Due Date: July 1, 2018.
Who: Establishments with 250 or more employees that are currently required to keep OSHA injury and illness records, and establishments with 20-249 employees that are classified in certain industries with historically high rates of occupational injuries and illnesses. Covered establishments with 250 or more employees are only required to provide their 2017 Form 300A summary data, as OSHA is not accepting Form 300 and 301 information at this time.
What: Covered establishments must electronically submit information from their 2017 OSHA Form 300A.
When: In 2018, covered establishments must submit information from their completed 2017 Form 300A by July 1, 2018. Beginning in 2019 and every year thereafter, covered establishments must submit the information by March 2.

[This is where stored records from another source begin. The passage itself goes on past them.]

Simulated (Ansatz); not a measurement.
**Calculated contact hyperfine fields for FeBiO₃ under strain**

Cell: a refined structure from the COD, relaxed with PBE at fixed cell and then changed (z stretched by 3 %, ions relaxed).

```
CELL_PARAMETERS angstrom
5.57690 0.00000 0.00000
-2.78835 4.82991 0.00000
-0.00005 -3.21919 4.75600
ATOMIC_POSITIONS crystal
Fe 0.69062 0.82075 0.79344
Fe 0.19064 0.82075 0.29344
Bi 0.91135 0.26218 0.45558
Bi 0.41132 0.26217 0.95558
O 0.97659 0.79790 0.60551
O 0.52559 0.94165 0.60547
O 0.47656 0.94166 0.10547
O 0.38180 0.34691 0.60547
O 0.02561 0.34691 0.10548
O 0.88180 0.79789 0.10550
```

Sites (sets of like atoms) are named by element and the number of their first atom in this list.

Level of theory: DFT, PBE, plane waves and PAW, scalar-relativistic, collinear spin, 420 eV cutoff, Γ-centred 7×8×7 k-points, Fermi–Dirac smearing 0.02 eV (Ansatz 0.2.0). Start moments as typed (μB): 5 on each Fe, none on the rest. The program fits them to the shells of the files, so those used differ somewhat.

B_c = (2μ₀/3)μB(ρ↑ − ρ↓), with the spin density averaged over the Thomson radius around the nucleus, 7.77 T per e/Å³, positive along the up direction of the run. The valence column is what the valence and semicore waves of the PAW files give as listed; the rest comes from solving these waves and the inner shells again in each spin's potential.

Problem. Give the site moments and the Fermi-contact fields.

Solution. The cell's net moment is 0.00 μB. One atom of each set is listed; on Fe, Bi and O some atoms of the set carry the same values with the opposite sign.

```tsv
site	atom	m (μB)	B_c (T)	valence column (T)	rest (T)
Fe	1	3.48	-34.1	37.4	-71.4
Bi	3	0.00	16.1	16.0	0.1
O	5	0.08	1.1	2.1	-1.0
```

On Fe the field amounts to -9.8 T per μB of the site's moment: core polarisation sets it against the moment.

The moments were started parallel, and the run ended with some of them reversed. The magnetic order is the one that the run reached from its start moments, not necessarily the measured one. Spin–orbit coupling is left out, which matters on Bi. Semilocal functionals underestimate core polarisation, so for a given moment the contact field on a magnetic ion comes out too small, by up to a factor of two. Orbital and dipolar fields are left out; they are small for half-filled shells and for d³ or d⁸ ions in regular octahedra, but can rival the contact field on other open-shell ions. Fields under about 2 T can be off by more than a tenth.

How: OSHA has provided a secure website that offers three options for data submission. First, users will be able to manually enter data into a web form. Second, users will be able to upload a CSV file to process single or multiple establishments at the same time. Last, users of automated recordkeeping systems will have the ability to transmit data electronically via an API (application programming interface).
Electronic submission of OSHA 300A:
2017 was the first year some companies were required to electronically submit their OSHA 300A information (Even if they had no injuries to report).
This is the second year some companies are required to electronically submit their OSHA 300A information.
State-government and local-government establishments in State Plans states are required to electronically submit injury and illness information. Please contact your State Plan office for further information.
“OSHA recently announced that employers in the seven states currently without electronic reporting regulations must submit their 2017 injury and illness data to the agency. Two of those states, however, have taken issue with the mandate. An OSHA official said the agency will meet internally to address the disagreement, but admitted it ultimately can’t issue fines or citations for non-compliance in those seven states: California, Maryland, Minnesota, South Carolina, Utah, Washington and Wyoming.”